At the polar ends of a spectrum, there are two types of negotiators: the Turkish rug merchant and the Italian mob boss. Vice President and General Counsel Robert Norton recommends that you be neither.

“You should be somewhere in the middle,” said senior Anna Eby, who’s taking Norton’s negotiations class this semester. She said she thought she was too “nice” to be a negotiator, but she’s learning that the best negotiators add value — both for themselves and for the other parties.

Norton has taught the two-credit negotiation class at Hillsdale for a few years now, and he said his goal is to teach students a skill even most lawyers are missing.

“I decided to teach it because I believe it is an essential skill that few people ever receive any training in,” Norton said in an email. “Only a fraction of practicing attorneys ever receive any training in it. It was less than 10 percent the last time that I heard a statistic.”

Eby said she took the class because she thought of herself as a bad negotiator.

“I kind of went into the class thinking that I was an awful negotiator because my view of negotiations was that just kind of like, ‘I’ll give you 10 dollars for this.’ ‘No, 15.’ ‘No, 12.’ Then you finally agree at something in the middle,” Eby said. “I’m finding out that it’s much more about what kind of value you can add to people and how you can create value for yourself. And everybody’s happier in the end.”

For the first assignment of the semester, Norton asks students to take a small item and trade it for something more valuable. Last semester, it was glow-in-the-dark fish bait. This semester, it was Valentine’s chocolate and Starbursts.

“It wasn’t even good chocolate either,” Eby said. “It was shaped like a dog.”

Norton challenges the students to use their networks, their knowledge, any means at their disposal, to trade the trinkets for something worthwhile to them. His only rule: don’t lie.

Eby won the challenge this year, turning her candy into a $403 value. She drew a diagram of the many negotiations it took for her to arrive at the end, and it took up almost a whole sheet of notebook paper. She traded for everything from food to a guided tour, landing assets such as wine, a piece of commissioned artwork, 30 minutes of puppy time in the student union, and a group trip to Central Hall. Eby said she was probably overcompensating, but it worked out well.

“I really got into this. I was kind of terrified because I was like, ‘I’m going to do awful on this,’ so I think I just really overcompensated. And I tried really hard, and I did a lot better than I thought I was going to,” she said. “I talked to like every person I know and tried to trade something to them. I used social media to advertise.”

Norton has been teaching negotiations classes for almost 30 years, but he said he’s still learning too.

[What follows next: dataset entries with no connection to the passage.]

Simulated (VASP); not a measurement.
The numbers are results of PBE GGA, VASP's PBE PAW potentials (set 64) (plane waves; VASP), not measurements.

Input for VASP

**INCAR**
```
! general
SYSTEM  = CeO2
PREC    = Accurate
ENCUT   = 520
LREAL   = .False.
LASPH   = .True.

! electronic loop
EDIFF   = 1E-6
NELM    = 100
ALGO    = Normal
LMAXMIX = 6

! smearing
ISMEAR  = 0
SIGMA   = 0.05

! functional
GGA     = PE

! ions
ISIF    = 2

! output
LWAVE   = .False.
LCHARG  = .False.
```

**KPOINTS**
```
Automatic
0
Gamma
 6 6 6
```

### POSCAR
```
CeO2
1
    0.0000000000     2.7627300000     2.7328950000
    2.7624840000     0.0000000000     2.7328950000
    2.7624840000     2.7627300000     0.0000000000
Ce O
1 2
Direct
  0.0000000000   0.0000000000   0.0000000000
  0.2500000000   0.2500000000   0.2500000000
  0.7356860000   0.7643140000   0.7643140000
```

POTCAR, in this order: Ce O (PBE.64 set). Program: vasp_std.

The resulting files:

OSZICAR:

“It is has been 27 years since my first negotiation class, and I realize that I still have much to learn and improve upon,” he said. “I hope that students come away more confident in their negotiating skills and looking for opportunities to achieve great results for themselves, their families and the organizations they care most about.”

Rachel Solomito ’17, who also took the class, said she would recommend it to other students.

“This is a normal part of life, people negotiate all the time,” she said. “Even relationships with other people, there’s a soft negotiation there. It’s everywhere, and I think it’s probably good to take the class to be exposed to the fact that it is everywhere.”